The latter is dwarfed by comparison. There is no USSR. There is no military to battle. The people in Iraq don't want the insurgents to further enslave them as Saddam did. But, they certainly don't want us calling the shots either.

This is messiness of the highest order, but it ain't anything remotely related to Cold War confrontations. The comparison to Northern Island is much better.

Northern Ireland, sorry.

Northern Ireland, my ass! What makes Northern Ireland go, is a local majority of unionist Protestants, who have long benefitted from oppressing the local Catholic minority, who, in turn, are part of the Island's Catholic majority.

In Iraq, there is no Iraqi majority, local or global, with actual power. And, the U.S. is supporting no one, of any real importance.

There is only the U.S. and its puppets.
The most likely scenario is one in which the U.S. is thrown out, by a general uprising or protest, joined by literally millions of Iraqis.

It's not clear from Von's quote, so I should say that I wrote that over a year ago and was looking back on it today. I think (alas) that it's held up pretty well. And of course there are all kinds of ways that Iraq is nothing like NI -- the narrow comparison was just the specific pattern of violence directed against the occupier. And car bombs and political assassinations it has been. But I agree that the Leb comparison is probably a stronger one, too.

Navy Davy, your account of Vietnam is hardly uncontroversial, especially on this blog. Many people these days believe that the regime which the US tried to prop up lacked popular support, and that the South Vietnamese welcomed the North in a spirit of repelling yet another outside invader, after France and Japan. There is certainly evidence that the US dropped more bombs on the South than the North. But I digress.

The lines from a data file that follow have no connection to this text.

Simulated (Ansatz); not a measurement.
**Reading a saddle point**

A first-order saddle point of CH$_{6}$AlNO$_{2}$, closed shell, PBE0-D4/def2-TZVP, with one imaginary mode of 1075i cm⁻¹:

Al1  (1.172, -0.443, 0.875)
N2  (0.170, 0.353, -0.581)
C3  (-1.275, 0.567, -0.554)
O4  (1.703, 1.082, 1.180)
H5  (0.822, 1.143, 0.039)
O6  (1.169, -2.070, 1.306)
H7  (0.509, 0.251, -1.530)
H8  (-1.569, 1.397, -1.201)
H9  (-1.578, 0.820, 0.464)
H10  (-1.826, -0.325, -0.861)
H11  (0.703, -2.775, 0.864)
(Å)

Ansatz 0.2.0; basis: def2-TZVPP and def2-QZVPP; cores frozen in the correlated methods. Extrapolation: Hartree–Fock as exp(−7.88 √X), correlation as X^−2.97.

I don't think the NI parallel gets us anywhere constructive. In that case, a resistance movement (PIRA) was effectively persuaded to cease military operations by the promise of a governing structure which would (a) end the hitherto civil rights abuses by the Unionist majority and (b) manage fairly the eventual demographic shift towards a Republican (Catholic) majority in the province. A critical element here was the UK government conceding that if, at one point in the future, the population wished to leave the UK, they would accede. By contrast, there is no way that the US (with its current administration) would ever tolerate an Iraqi regime that might ask them to pack up their bases and leave.

I should also point out that the level of bombing/assassinations during the Troubles (post-1969) at no time came CLOSE to the level of killing we're seeing here. We're talking orders of magnitude.

I lived through the troubles, have family in Iraq, and know several ex-security Ulster hands working as ‘Contractors’ over there. There are some tactical similarities to fighting in one of hot zones of the troubles like South Armagh. But the big difference is South Armagh is tiny the danger zones in Iraq are large and numerous.

In N.Ireland we had essentially two ruthless but very sophisticated groups PIRA and the Brit security machine, fighting a conflict of very measured atrocity. Daily life was barely disrupted for most people, in 30 years less than 3,000 people died.

In Iraq we have the magnificent but firepower reliant US Army facing multiple mutually hostile groups, there is almost no inter-cultural empathy. Mass casualties are routine. An Omagh or a Bloody Sunday would barely make the front page. There are patches of fire approaching the density of the Korean War.

Lebanon is a much better comparison. Iraq is worse than Lebanon. It's never likely to approach the carnage of Vietnam.

Kieran -- I'll add the necessary context.

The other factor about Northern Ireland is that very few people in the rest of Britain cared whether NI was British, Irish or Hungarian. The place has always been viewed as a shithole which just sucks in money. This may well turn out to be the case with Iraq. You'd have to shift a lot of oil over many years to cover $200 billion spent and accumulating interest as of now.